Explain that students will be paired up, then each will read the descriptions to their partner and their partner must guess the word or phrase. One of my favorite ways to pair kids up is to distribute a playing card to each student. Then tell them they must get up and find the person with the same number and color. (So a red 2 finds another red 2, a black four finds another black four, etc.) Tell them they have 2 minutes to find their partner and start quizzing each other. Then (and this is important) set a timer for 2 minutes! Walk around the room and listen. First recognize that more students are talking about math than before...so yay it's working! After two minutes, tell students to go find someone with the same number but a different color and set the timer for another two minutes. Next pairing can be an even numbers must find even numbers with same color (odds must find odd numbers with same color). Then switch to even number and opposite color, etc. Depending on the number and difficulty of concepts, I try to do about 4 pairings. If you do too few, they don't get comfortable. If you do too many, they stop talking about math. Because I am circulating and listening in, I often see 100% of kids talking about math. Sometimes I listen and write down words or phrases I hear and share them with the class after the activity. I tell them these are my favorite things. I always include an error from someone and tell them how happy I was to hear that because it allowed the pair of students to have a deeper discussion about math.

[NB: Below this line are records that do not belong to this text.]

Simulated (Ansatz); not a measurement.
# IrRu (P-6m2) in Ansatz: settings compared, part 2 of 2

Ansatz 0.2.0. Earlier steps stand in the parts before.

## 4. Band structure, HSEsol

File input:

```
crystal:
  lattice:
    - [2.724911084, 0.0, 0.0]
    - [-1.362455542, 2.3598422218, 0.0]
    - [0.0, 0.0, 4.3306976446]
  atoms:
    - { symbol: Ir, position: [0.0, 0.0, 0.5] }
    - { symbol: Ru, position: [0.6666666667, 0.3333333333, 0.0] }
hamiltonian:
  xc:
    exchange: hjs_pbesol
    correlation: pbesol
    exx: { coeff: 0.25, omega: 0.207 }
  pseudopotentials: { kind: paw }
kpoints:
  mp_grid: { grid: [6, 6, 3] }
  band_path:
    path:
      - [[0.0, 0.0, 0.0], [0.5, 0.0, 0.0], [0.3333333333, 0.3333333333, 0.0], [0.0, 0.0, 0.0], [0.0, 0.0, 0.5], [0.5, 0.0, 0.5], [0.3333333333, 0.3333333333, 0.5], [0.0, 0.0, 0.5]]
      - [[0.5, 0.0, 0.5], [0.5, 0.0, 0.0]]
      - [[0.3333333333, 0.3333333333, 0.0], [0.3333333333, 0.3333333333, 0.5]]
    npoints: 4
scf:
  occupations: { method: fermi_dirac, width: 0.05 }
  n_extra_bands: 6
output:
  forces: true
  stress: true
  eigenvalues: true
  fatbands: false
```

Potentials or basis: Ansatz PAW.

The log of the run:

Here's why I think this activity gets them talking about math. They have the vocabulary in front of them. They can take turns reading or answering. They only have to say it in front of one other person. Listening helps them with their pronunciation (non-collinear is a mouthful for non-verbal kids). They know the activity will end. (The timer is important.) They believe they can be successful before they start.

Here's my new goal. How do I create all those components in every activity I do? I think these are the key parts to getting kids to talk about math.